Also, Bishop's bookkeeper quit to move on to another job. Bishop hired another, who later died. Eventually he got around to filing his tax returns.
"When the dust settled, some of the money didn't make it onto his return," Secrest says. "He should have put his money into one account and hired staff to take care of these things."
The trial itself was not unusual in the presentation of evidence. Rare, though, was the list of character witnesses to be called by the defense: a sitting U.S. district judge (David Hittner), a former U.S. attorney (Ron Woods) and, stranger yet, two current prosecutors with the U.S. Attorney's Office, Paula Offenhauser and Katherine Haden.
None of them was called to the witness stand.
Secrest decided against their testimony, he says, because in doing so, he could have opened up a new avenue of attack for the prosecutors.

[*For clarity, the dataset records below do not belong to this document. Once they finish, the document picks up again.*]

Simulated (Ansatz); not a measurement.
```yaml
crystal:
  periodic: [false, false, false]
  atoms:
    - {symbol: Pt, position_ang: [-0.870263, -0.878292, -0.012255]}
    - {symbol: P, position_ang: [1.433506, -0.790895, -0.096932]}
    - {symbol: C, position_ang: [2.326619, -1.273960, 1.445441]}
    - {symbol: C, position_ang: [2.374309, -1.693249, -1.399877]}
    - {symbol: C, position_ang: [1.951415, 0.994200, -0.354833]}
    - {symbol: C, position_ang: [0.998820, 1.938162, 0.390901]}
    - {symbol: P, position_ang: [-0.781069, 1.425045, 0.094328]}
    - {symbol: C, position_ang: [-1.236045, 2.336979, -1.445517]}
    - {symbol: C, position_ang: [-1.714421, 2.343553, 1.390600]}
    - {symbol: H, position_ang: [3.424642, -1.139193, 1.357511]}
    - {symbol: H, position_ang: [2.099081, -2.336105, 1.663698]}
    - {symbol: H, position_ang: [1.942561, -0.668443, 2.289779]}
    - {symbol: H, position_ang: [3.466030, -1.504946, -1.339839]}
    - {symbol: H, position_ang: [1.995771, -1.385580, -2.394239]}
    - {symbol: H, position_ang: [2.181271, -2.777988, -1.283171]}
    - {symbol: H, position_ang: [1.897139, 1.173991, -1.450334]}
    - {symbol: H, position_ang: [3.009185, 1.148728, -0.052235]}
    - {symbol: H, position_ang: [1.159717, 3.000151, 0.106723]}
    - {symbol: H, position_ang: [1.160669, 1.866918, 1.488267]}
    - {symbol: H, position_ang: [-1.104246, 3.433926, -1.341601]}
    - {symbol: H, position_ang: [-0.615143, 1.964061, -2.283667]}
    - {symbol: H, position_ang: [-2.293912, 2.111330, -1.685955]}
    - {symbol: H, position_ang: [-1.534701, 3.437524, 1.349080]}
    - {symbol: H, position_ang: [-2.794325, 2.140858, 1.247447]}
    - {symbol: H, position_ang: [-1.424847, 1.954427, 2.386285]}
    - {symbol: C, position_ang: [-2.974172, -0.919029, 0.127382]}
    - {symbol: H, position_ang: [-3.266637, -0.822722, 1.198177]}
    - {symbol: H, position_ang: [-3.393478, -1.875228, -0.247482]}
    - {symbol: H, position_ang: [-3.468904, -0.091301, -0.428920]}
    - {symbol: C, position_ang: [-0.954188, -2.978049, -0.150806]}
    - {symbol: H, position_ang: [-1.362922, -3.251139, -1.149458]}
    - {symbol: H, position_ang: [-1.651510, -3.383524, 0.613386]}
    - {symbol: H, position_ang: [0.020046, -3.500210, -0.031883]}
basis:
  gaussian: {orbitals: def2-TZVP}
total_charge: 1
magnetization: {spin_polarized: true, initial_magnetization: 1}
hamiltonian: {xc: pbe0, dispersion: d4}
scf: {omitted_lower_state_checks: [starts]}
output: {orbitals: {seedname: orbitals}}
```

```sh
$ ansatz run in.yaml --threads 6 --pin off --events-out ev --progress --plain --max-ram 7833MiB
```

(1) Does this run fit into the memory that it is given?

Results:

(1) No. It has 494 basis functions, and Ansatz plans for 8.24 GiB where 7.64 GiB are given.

"The government can go into character issues," he says. "Bishop has made enemies, ruffled feathers. He is an in-your-face litigator."
Some, including a prosecutor in the U.S. Attorney's Office who is familiar with the evidence, say Secrest made a mistake in not calling the character witnesses, even though the prosecutor thinks that the government would still have had a strong case against Bishop.
That assistant U.S. attorney, who asked to remain anonymous, says he can recall no other case in his career where assistants in his office were willing to testify for the defense. Haden says both she and Offenhauser are "friends" of Bishop's wife.
Secrest says that he will appeal the verdict and that he will call those important character witnesses to testify at the sentencing hearing. Under mandatory federal sentencing guidelines to be followed by Judge Ewing Werlein, Bishop could receive from 27 to 33 months in prison.
It will be a long fall for a man who helped move the local and state GOP from a political afterthought to a potent political force.
"It's tough to work all this hard for this," Bishop says, "and then to have it crash down."